Experts on solar energy are converging in Raleigh today for a conference designed to help expand the development of new technology. Siemens Industry is partnering with the North Carolina Solar Center for "Solar Exchange East" at North Carolina State University. Stephen Kalland is Executive Director for the North Carolina Solar Center. He says the conference will cover a number of issues.
Stephen Kalland: "There are sessions that are going to focus on economic development in the southeast as a hub for these kinds of issues in clean tech. There are sessions that are going to talk a little bit more about the codes and standards issues, some of the policy and regulatory issues that have to be dealt with. There's a session dealing with commercial-scale projects... folks that are working on different financial models to help make big projects financially viable. There's a group that's going to be talking about research here at the university in solar energy, looking at some of the next generation of technologies that are going to be available. "
Kalland says it's no surprise Raleigh is the site for the conference. North Carolina holds potential for solar electricity as well as solar-powered thermal systems. There are more than 800 registered solar projects in North Carolina, mostly in the Research Triangle region. That's according to the North Carolina Sustainable Energy Association's 2011 Clean Energy Data Book.

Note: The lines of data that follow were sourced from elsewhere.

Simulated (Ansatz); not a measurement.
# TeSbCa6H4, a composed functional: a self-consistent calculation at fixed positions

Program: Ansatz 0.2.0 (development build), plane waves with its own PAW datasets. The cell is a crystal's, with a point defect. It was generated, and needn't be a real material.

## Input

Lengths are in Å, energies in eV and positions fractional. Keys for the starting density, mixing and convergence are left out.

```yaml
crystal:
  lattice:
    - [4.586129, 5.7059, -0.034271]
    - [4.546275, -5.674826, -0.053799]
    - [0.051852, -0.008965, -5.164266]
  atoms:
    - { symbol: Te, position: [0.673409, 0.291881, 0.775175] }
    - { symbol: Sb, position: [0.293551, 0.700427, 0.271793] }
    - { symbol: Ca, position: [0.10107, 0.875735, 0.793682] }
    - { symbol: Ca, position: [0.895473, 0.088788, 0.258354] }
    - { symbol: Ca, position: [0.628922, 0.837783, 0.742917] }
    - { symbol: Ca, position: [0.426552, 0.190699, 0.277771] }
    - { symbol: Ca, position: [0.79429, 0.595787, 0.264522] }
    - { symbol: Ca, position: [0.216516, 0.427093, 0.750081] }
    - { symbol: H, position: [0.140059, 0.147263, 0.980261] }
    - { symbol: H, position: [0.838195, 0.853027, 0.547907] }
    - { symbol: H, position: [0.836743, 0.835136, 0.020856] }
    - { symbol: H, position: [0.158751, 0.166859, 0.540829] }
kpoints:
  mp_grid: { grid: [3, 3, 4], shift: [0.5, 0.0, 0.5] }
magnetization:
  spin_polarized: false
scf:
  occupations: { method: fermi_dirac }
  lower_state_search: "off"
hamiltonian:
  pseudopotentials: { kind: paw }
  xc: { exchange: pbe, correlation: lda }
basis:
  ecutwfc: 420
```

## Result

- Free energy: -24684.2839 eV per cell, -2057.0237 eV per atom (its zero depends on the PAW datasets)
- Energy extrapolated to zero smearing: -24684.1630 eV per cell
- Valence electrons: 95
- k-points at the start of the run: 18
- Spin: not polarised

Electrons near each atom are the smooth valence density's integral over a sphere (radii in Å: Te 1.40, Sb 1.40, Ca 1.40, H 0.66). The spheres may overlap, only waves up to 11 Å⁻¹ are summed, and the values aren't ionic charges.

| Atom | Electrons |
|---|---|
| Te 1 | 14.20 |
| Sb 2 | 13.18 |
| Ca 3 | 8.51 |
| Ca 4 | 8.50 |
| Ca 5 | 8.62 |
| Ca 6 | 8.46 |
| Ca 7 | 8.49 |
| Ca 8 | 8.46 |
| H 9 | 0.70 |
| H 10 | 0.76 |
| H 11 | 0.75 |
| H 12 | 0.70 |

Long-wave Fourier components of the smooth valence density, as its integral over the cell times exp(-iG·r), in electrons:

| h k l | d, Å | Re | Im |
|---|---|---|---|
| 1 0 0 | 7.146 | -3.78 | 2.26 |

Kalland says news in the last week that the California-based solar company Solyndra has gone bankrupt shouldn't be misconstrued as an omen for the industry. He says there will always be companies that go under in a developing field.
The conference comes at a time when environmental groups are trying to secure more investments in clean energy from Duke and Progress Energy as the two utilities seek to merge. Solar industry advocates argue more investment would spur innovation and job growth.